Introducing Photography Techniques: Some Basic Vocabulary for Teaching Kids How to See
There's obviously much more to photography than the few aspects described here, but introducing the basics will teach the kids a fundamental understanding of how to think before taking a picture. This introduction will also give you a platform to move further into the aesthetics with older kids.
If you have already had kids taking pictures while introducing the camera and the camera's basic features, you have been stressing the importance of looking, seeing the big picture and making conscious decisions. Now you're ready to get into the core decision factors: angle, pan, distance, level, focus and framing.
By the way, it's important to use this common photographic vocabulary rather than apparent synonyms that have emotional connotations. Focus should be described as soft or sharp, for example, not "strong" or "hazy." Why? Because those kinds of words more closely describe the emotional effect of the finished photo, not the conscious decision-making process that went into creating the effect. You should explain this concept to the kids and get them comfortable with using the accepted terms of art so that everyone has a common vocabulary. Emphasize that before taking pictures, one must make conscious decisions.

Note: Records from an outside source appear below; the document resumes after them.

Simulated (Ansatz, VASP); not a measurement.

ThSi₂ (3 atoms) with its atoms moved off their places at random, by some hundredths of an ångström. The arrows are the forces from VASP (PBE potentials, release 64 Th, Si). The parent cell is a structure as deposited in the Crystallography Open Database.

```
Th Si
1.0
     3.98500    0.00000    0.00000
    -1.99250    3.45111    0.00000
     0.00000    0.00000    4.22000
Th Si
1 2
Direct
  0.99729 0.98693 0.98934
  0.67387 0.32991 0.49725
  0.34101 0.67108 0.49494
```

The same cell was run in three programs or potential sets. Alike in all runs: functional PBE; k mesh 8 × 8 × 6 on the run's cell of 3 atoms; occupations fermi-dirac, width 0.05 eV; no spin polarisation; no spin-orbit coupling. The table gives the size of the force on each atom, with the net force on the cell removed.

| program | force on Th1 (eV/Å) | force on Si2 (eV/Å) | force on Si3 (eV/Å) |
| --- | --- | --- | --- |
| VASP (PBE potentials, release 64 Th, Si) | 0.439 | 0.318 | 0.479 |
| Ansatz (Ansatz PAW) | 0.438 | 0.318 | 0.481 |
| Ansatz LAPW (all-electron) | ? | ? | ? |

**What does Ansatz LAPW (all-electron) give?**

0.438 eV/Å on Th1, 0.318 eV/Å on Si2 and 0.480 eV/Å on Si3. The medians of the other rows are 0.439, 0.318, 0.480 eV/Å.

We recommend introducing just one technique a day and letting kids practice, but you may want to make adjustments depending on your session schedules, the age of your kids and the scope of your program. Start by showing some photos from books of photography, especially any that reflect themes you are working on in your classes. Spend a few minutes discussing what some of the photos communicate or what they inspire the kids to think about. Do this every day as part of your photography lesson.
Most important, remember to teach the skills as part of a project. Introduce a skill, then do part of the project that uses it (or that does not need more advanced skills). You must introduce techniques slowly and then practice them, and that practice should always be in the context of an inquiry-based project in order to be meaningful.